In 755 A.D., five years after the rise of the Abbasids, during the reign of Abu Jaffar, the 3rd Abbasid Caliph, a rebellion broke out in China the leader of which was a Turk named An Lu-shan. Emperor Hasuan Tsung was driven from his capital and he abdicated in favour of his son Su Tsung (756-763 A.D.) who appealed to the Arabs for help. Abu Jaffar sent 4,000 Muslim soldiers who recovered Sian and Honanfu for the Emperor in 757 A.D.

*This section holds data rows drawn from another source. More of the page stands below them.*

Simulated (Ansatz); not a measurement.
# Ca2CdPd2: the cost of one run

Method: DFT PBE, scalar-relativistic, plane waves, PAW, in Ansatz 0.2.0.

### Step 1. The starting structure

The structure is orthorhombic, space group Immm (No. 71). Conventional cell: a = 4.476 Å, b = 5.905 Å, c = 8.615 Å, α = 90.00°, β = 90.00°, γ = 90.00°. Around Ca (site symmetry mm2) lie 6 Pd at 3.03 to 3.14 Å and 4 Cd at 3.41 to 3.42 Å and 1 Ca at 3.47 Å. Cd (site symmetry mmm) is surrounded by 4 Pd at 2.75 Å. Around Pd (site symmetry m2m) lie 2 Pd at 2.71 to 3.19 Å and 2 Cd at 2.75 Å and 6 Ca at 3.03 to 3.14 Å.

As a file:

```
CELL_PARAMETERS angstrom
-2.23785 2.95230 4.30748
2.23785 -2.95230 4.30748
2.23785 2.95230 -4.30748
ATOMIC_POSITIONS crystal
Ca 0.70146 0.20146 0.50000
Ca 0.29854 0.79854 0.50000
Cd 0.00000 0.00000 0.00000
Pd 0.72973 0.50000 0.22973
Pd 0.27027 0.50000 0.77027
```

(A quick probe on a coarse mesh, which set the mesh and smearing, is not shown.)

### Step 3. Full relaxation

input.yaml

These soldiers never went back, but instead married in China and formed the nucleus of the naturalised Chinese Muslims in Western China whose descendents live there even today. The story was repeated by Tai Tsung (763-780 A.D.), son of Su Tsung, who also sought help from Abu Jaffar when 300,000 Tibetans invaded his kingdom. Abu Jaffar sent a large contingent so much so that the Chinese government was obliged to double the tax on tea to raise funds to pay them. These Muslims also settled down in Western China and some in Yunnan, in South China, where they came to be known as Panthays.
As a result of contact with Muslim armies, many people accepted Islam, among them a tribe ralled Hui Chi, after whom the Muslims of China were known until the time of the Yuan (Mongol) dynasty, when the name was changed to Hui-Hui, by which name they are still known. But there is another name, which is generally used by Muslims, that is, Ching Zhen, In Chinese, Islam is called Ching Zhen Jiao, meaning Pure Religion, as Ching and Zhen mean clean and real respectively.